The fundamental undemocratic nature of attack ads

Green Party leader Elizabeth May opened up the winter session Parliament with a press conference shortly before the House resumed sitting, where she expressed her dismay with the recent spate of attack ads. While May has called for these ads to be banned before – as has been done in countries like the UK, where television and radio political advertising has been banned – she had some specific and timely criticism of these attack ads.

“Attack ads are by definition fundamentally anti-democratic. Research into why attack ads ‘work’ tells us that they work by discouraging voters from showing up. Voter suppression is even a turn of phrase used by Republicans south of the border, and I’m afraid this very anti-democratic strategy has come to Canada. It’s time to send it packing.

“Attack ads work by making voters think that it’s all too unpleasant. They tune out political discourse because it’s all dreadful.”

May lays much of the blame on the party apparatus and “spin doctors,” who use issues to gain partisan advantage and to stick it to their opponents rather than to actually address problems. She noted that political parties are exempt from broadcast advertising standards, and she called on parties to adhere to these standards regardless.

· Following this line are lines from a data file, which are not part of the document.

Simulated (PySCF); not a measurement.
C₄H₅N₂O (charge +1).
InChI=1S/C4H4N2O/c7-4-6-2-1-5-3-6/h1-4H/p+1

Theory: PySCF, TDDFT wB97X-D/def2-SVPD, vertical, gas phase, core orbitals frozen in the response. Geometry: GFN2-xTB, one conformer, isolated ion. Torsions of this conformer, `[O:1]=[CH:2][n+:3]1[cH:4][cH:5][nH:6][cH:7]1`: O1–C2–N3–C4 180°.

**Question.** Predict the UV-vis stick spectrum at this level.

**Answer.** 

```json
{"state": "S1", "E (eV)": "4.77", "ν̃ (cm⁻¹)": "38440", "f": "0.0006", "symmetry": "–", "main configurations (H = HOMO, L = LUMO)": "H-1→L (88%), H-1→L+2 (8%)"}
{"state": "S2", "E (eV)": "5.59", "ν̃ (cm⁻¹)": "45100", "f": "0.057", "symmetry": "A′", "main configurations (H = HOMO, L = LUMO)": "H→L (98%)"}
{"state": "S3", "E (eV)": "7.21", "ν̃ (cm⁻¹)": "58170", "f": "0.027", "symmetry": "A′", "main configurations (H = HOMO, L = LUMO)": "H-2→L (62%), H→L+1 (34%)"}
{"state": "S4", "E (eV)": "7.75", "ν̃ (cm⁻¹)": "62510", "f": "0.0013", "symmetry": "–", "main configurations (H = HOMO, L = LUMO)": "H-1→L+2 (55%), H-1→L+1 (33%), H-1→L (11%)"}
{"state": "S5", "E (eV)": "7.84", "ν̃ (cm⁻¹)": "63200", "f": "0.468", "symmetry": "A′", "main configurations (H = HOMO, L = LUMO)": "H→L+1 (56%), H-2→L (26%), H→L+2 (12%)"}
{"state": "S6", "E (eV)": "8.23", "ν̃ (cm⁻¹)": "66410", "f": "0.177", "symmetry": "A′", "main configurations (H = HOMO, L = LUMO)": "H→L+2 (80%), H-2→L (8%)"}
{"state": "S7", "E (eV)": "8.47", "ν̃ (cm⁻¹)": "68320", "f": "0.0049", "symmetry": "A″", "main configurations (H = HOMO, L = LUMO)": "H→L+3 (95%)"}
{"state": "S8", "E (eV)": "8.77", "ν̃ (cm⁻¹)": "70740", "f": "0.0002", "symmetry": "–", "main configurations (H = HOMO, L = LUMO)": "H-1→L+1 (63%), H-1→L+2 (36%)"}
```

“Tim Horton’s wouldn’t be able to run attack ads against Starbucks the way Mr. Harper can run attack ads against Mr. Layton or Mr. Ignatieff, or vice-versa. Shouldn’t we hold our elected officials – in fact our Prime Minister – to a higher standard of behaviour than those who would want us to buy their goods and services? Certainly Mr. Harper can meet the same standards as Tim Horton’s.”

May also noted that the Green Party’s voter share was the only one to increase in the last election, and that demonstrated ways in which voter suppression tactics were operating between the other parties, and advertising which left voters wanting.

“Canadians are desperate to hear from the people seeking public office – what are you for? What do you care about? Why do to you do this? Where do you see solutions to the problems? How could you perhaps find common, cooperative approaches that might approach compromises on all sides, but would get us to a better policy? Because of the excessive partisanship that now pervades our culture, issues that could be solved in the House are actually sabotaged by spin doctors in order to create a wedge issue.”

Even though attack ads have the capacity to generate funds for the parties being targeted, as was demonstrated during this latest round when the NDP declared that they had a “banner day” of fundraising after Jack Layton put out an appeal in the wake of the ads, May sees the longer-term effects of voter suppression as detrimental.

“As we go into what may be a spring 2011 election, will it be the policy of the political strategists and spin doctors in other parties to actually discourage voters from going to the polls? We see people in the streets in Egypt to try to get democracy. We know people around the world will risk their lives to get democracy, and in Canada we appear to have, at the level of political strategists for election campaigns, people willing to deliberately poison democracy in Canada through this kind of negative advertising.”